That’s the word according to a report from the American Coalition for Clean Coal Electricity. The Daily Caller has the story, saving us the trouble of reading the report:
Within the next three to five years, more than 200 coal-fired electric generating units will be shut down across 25 states due to EPA regulations and factors including cheap natural gas, according to a new report by the American Coalition for Clean Coal Electricity.
We recently wrote about the loss of 1,200 coal industry jobs. The closure of 200 power plants, and the impacts on the coal industry, is going to cost a lot more than 1,200 jobs. It’s also a lot of electricity. The report states that as much as 36,000 megawatts (MW) of coal-based electricity may be loss due to the the so-called war on coal. By comparison, the Solar Energy Industries Association reports that the U.S. today has only about 5,700 MW of installed solar electric capacity. Although the solar industry is young, and growing rapidly, compensating for 36,000 MW of coal is going to be difficult. I assume that most of it will come from natural gas.
The war on coal, as Obama Administration and EPA critics have labeled the ongoing efforts to control power plant emissions, is gaining traction in the presidential and congressional races. Matter of fact, the state of the coal industry may swing the vote in three big states: Pennsylvania, Ohio, and West Virginia. And don’t doubt for a second that folks aren’t willing to make political hay out of this issue:
On Friday, the coal industry caught a slight break as the House voted 233 to 175 to stop the Obama administration’s so-called “war on coal,” passing a bill that would limit the EPA’s regulatory authority over greenhouse gases and limit the Interior Department’s ability to issue coal mining rules.

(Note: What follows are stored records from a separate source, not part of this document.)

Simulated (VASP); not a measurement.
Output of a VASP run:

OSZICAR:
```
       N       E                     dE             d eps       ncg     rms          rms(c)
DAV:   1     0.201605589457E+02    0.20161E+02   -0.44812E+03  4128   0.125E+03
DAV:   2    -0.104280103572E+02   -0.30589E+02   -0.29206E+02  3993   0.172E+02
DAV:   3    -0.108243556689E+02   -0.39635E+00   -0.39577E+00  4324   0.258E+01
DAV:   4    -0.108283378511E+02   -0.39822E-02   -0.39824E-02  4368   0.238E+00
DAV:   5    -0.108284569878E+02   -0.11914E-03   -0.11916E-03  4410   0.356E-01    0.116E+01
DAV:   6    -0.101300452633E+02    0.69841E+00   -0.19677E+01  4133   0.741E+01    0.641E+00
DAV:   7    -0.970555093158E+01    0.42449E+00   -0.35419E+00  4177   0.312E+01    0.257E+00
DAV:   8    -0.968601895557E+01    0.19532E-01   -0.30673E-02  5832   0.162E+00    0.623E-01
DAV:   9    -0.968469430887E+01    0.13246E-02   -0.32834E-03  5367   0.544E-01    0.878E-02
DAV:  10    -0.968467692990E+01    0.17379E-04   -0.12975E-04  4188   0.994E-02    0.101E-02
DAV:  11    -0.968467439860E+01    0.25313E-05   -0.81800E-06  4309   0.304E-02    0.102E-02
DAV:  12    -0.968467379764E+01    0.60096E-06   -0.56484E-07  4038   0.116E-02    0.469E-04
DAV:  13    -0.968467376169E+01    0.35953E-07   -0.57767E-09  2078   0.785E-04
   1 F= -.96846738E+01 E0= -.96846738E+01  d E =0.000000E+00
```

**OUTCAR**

This House bill isn’t going anywhere, of course, since the Democrats control the Senate. But that’s not really the point (the point is to highlight the issue for political reasons).
Who knows what will happen in November, but regardless of the election I think the future is one where the coal industry continues to shrink, coal jobs continue to be shed, the U.S. loses tens of thousands of MWs of coal-generated electricity, and electricity rates rise.